Federal investigators released dramatic photos Thursday of an engine flying off a doomed UPS cargo plane that crashed two weeks ago in Kentucky, killing 14 people, and said there was evidence of cracks in the left wing’s engine mount.

A series of six photos showed the rear of the engine starting to detach before it flew up and over the wing as flames erupted. The next image shows the wing engulfed by fire as the burning engine flies above it. The last image shows the plane starting to get airborne.

But the MD-11 plane only got 30 feet (9.1 meters) off the ground, the National Transportation Safety Board said, citing the flight data recorder in its first formal but preliminary report about the Nov. 4 disaster in Louisville, Kentucky.

Three pilots on the plane were killed along with 11 more people on the ground near Muhammad Ali International Airport.

The NTSB said the plane was not due yet for a detailed inspection of key engine mount parts that had fractures. It still needed to complete nearly 7,000 more takeoffs and landings. It was last examined in October 2021.

Earlier this week, Bill Moore, president of UPS Airlines, an arm of UPS, said the company is working with investigators to determine the key cause of the crash.
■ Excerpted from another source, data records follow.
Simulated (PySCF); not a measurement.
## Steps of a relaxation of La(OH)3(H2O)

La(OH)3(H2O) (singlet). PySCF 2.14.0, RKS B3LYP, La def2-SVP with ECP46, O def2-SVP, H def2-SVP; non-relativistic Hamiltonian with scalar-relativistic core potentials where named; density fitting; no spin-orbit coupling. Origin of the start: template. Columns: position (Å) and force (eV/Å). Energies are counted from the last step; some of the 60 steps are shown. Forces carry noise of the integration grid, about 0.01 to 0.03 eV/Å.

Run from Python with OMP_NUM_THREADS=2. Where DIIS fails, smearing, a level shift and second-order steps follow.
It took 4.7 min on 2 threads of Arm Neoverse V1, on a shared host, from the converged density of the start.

The NTSB report said there was a similar event in Chicago in 1979 when an American Airlines DC-10 crash killed 273 people. The DC-10 was the predecessor of the MD-11.

“The left engine and pylon assembly and about 3 ft of the leading edge of the left wing separated from the airplane and fell to the runway,” the report said.

The MD-11 and the DC-10 have some of the highest accident rates of any commercial planes, according to statistics published annually by Boeing.